Powering your home with wind energy
Pavilion's Steve Rigoni is the subject of an article in today's Buffalo News. Rigoni is a cash crop farmer, descendent of three generations of upstate dairy farmers, who has been featured in a pair of videos on The Batavian for his construction of a corn dryer that is fueled by switchgrass rather than propane. (If you haven't seen either of those videos yet, please check them out. It's pretty remarkable what Rigoni put together... from scratch.)
In the Buffalo News piece, Rigoni is in the spotlight again for his allegiance to alternative energies—this time, for mounting a windmill outside his home. From that article:
It’s easy to spot Steve Rigoni’s place in Pavilion — just look for the wind turbine spinning high above his house.
“I look at it as my midlife thing,” Rigoni said. “Some people get a Corvette, or a new woman — I got a windmill.”
His 10-kilowatt Bergey Windpower rig is hardly a wanton spree, however. While it cost him $25,000, after state incentives, it has nearly wiped out electric bills that used to average $120 to $140 a month.
Reporter Fred O. Williams calls it "wind power to the people."
For Rigoni, converting to wind power was as much a labor of love, he said, as it was about economics. A proponent of alternative energy, he also heats his home partly with wood, and burns switchgrass instead of propane to dry corn for his farming operation.

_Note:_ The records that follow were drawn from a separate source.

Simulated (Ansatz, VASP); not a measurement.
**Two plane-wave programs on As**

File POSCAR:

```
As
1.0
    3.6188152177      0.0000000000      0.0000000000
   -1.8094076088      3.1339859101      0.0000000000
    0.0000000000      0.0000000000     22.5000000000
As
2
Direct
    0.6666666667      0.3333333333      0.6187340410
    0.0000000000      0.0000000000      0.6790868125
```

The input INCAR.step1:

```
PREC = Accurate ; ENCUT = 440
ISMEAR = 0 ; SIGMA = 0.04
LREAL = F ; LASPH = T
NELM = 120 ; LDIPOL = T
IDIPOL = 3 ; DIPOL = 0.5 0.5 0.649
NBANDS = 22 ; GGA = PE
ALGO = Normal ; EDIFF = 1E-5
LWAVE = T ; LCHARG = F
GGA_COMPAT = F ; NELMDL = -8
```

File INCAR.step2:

But the wind turbine pays its way. For the last two years, it has pumped out about 800 kilowatt-hours a month, powering Rigoni’s washer, dryer, water heater, fridge and lights.
When the wind is blowing but the appliances aren’t on, the turbine spins his electric meter backward, generating a small credit toward future energy use.
“We don’t ever make much money on it,” he said.
It turns out that the Great Lakes region is "a prime wind-resource area," especially in the colder months, which would be good news for folks like us who max out our energy bills come January and February. But is it really worth it?
Does small wind save money? The rule of thumb is that a well-located turbine with an average wind speed of 12 mph and with 10-kilowatt capacity can generate about 1,000 kilowatt- hours a month, or enough to power a typical home — not counting heating or air-conditioning. Whether that will break even over the 20-year life of a turbine depends on current and future electricity rates. Utility rates of 10 cents per kilowatt-hour begin to make the cost of wind attractive.
Wind power economics just got a push from Congress. The financial bailout package enacted in October included a tax credit of up to $4,000 for small wind systems.
So, would you do it?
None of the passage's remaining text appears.